In your mind, you probably know what you need to do to be prepared for tests. Occasionally, something may surprise you—emphasis on a concept you considered unimportant or a different presentation of a familiar problem. But those should be exceptions. You can take all your well-honed study habits to get ready for exams. Here’s a checklist for study and test success for your consideration:

Read all assigned lessons, attend all classes, take notes during each class, review and improve notes, study regularly, re-read significant text passages, review with classmates, take authentic practice tests, practice timed writing, and get enough sleep every night.

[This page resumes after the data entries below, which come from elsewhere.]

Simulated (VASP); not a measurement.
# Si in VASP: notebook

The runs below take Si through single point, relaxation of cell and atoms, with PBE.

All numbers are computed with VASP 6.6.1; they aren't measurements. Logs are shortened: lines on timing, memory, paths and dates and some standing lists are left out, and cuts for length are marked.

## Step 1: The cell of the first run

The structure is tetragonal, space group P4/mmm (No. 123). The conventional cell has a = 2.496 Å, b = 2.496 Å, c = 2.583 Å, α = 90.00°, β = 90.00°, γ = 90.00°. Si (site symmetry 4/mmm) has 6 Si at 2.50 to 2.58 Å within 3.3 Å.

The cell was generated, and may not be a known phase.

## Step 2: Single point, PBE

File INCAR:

Read this list with each separate class in mind, and check off the items you already do. Give yourself one point for every item you checked. If you always take the success steps—congratulations! They are not a guarantee, but doing the steps mindfully will give you a nice head start. If you do fewer than five of the steps—you have some work to do. But recognition is a good place to start, and you can incorporate these steps starting now.

As strange as this may sound, you can find some interesting research articles online about using the taste or smell of peppermint to increase memory, recall, and focus. Read more at: http://naturalsociety.com/mint-scent-improve-brain-cognition-memory. While sucking on a peppermint disk won’t replace studying, why not experiment with this relatively easy idea that seems to be gaining some scientific traction?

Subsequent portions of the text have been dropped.